Businesses using the Internet should not assume that traditional coverage will be adequate for new risks.

Conducting business on the Web generates many concerns beyond traditional risks. These exposures vary with the function of the Internet presence. Some important questions are: Does the site provide content only? Is the content provided by third parties? Does the site provide advice? Do other businesses rely on the site for their own revenue? Does the site gather personal information about visitors? Some of the more prominent risks are system damage and security threats, intellectual property claims and liability arising from Internet publication.

So, will standard-form policies carried by most businesses respond to these Internet-related claims? Firms attempting to transfer their e-commerce risks into the commercial insurance marketplace often will have to submit to a risk assessment by the carrier's staff or consultants to answer this and other questions. A standard package of business insurance today includes, among other things, both first- and third-party coverages. Typically, first-party coverage covers "direct physical loss of or damage to property" or "loss of or loss from damage to...tangible property."

Courts are conflicted over whether harm to data, information or the electronic functioning of a Web site falls within these coverages. Recently, a federal court in Arizona held that "'physical damage' is not restricted to the physical destruction or harm of computer circuitry but includes loss of access, loss of use, and loss of functionality." But other courts have held that cell-phone authorization codes and proprietary technical information are not covered as "tangible property."

Many carriers will provide electronic data-processing endorsements that explicitly relate to computer systems. There is no standard language for these endorsements, however, and coverage disputes may arise regarding what information or systems are covered.

Coverage for liability to third parties typically defines covered "property damage" to include "physical injury to tangible property including all resulting loss of use of that property" and "loss of use of tangible property that is not physically injured."

The scope of the terms "tangible property," "physical injury" and "loss of use" in the e-commerce world are uncertain, and insurers are likely to contest large property-damage claims. As in the first-party context, many carriers will challenge claims under standard general liability policies, arguing that purely economic loss that is not related to physical harm is not covered.

Many of the content-based intellectual property, media and privacy exposures discussed above might be presented not as property damage claims but as "personal injury" or "advertising injury" claims under existing liability coverages.

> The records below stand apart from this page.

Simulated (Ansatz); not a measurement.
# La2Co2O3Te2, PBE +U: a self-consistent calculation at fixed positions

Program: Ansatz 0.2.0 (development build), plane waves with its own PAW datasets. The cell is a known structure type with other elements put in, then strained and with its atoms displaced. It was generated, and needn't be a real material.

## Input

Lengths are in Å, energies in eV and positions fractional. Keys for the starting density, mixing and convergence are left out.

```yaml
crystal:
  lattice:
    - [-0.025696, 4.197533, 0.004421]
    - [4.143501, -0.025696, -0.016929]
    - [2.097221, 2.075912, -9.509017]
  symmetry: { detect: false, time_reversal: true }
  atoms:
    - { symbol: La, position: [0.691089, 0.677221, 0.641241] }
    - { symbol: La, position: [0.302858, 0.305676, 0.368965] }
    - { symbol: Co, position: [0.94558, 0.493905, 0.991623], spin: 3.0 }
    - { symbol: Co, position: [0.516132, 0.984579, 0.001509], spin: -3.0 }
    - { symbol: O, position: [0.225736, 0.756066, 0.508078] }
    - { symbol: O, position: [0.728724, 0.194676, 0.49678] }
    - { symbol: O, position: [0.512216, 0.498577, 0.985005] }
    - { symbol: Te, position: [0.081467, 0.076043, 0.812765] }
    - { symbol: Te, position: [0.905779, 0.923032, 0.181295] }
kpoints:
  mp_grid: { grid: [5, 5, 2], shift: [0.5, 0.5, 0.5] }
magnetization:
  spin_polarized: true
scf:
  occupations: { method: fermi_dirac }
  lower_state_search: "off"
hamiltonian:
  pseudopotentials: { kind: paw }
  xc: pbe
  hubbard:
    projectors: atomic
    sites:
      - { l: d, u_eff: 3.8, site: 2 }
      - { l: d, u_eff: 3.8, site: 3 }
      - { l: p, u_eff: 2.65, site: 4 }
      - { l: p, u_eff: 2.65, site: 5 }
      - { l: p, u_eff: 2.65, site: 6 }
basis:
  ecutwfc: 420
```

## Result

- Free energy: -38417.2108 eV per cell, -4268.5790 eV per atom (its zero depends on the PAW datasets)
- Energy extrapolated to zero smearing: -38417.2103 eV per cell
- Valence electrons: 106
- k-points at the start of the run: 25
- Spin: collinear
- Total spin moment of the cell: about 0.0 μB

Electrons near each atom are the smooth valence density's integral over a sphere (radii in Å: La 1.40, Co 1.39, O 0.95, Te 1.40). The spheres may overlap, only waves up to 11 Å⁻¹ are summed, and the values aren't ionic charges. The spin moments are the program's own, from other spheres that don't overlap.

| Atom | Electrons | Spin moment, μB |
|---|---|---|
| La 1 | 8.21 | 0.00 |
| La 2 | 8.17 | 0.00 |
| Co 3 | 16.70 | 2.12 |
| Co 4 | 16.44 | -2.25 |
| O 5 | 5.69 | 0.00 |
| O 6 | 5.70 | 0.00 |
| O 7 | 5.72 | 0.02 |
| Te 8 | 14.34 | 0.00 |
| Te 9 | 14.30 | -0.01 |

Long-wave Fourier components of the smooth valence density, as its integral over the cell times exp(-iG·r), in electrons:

Coverage questions are certain to arise regarding whether the policyholder's actions constitute covered "publication." For example, many businesses gather and package information for targeted marketing, but the business objective is not to disseminate the information in the traditional sense. Is this publication?

Also, there are standard policy exclusions that may be asserted as defenses, including the exclusion of all "advertising injury" coverage if the company's "business is advertising, broadcasting, publishing or telecasting." Insurers may argue that business on the Web is equivalent to advertising, broadcasting, publishing or telecasting and that any coverage would be afforded by separate media coverage, if it was purchased.

Given the difficulties in pursuing these claims, businesses using the Internet should not assume that traditional coverage will be adequate for new risks. Nor, of course, should they assume that significant claims are not covered without a thorough analysis of the potentially applicable coverage and the manner in which courts have interpreted it.

For future placements, insurers are molding the coverages they offer to address Internet-related risks. Some are excluding such risks from liability coverage and offering new policies ostensibly designed to cover them. Some risk managers view this as equivalent to difference-in-conditions coverage. Other insurers are leaving the liability policies alone and instead are writing additional media coverage.

Either way, lack of actuarial data, including the frequency and severity of claims, makes pricing difficult. Nevertheless, the potential exposure may exceed by multiples that of brick-and-mortar operations. Insurers are approaching these risks on a customized, case-by-case basis, much as they do professional liability coverage.

Businesses that have Internet exposures should assess the particular risks posed by their business and evaluate whether their existing coverage is adequate. If not, a broker experienced with the new coverages offered, including a knowledge of which carriers will customize coverage, should be consulted.

Bernard P.Bell a partner of Swidler Berlin Shereff Friedman, LLP, Washington, D.C., represents policyholders in insurance coverage matters.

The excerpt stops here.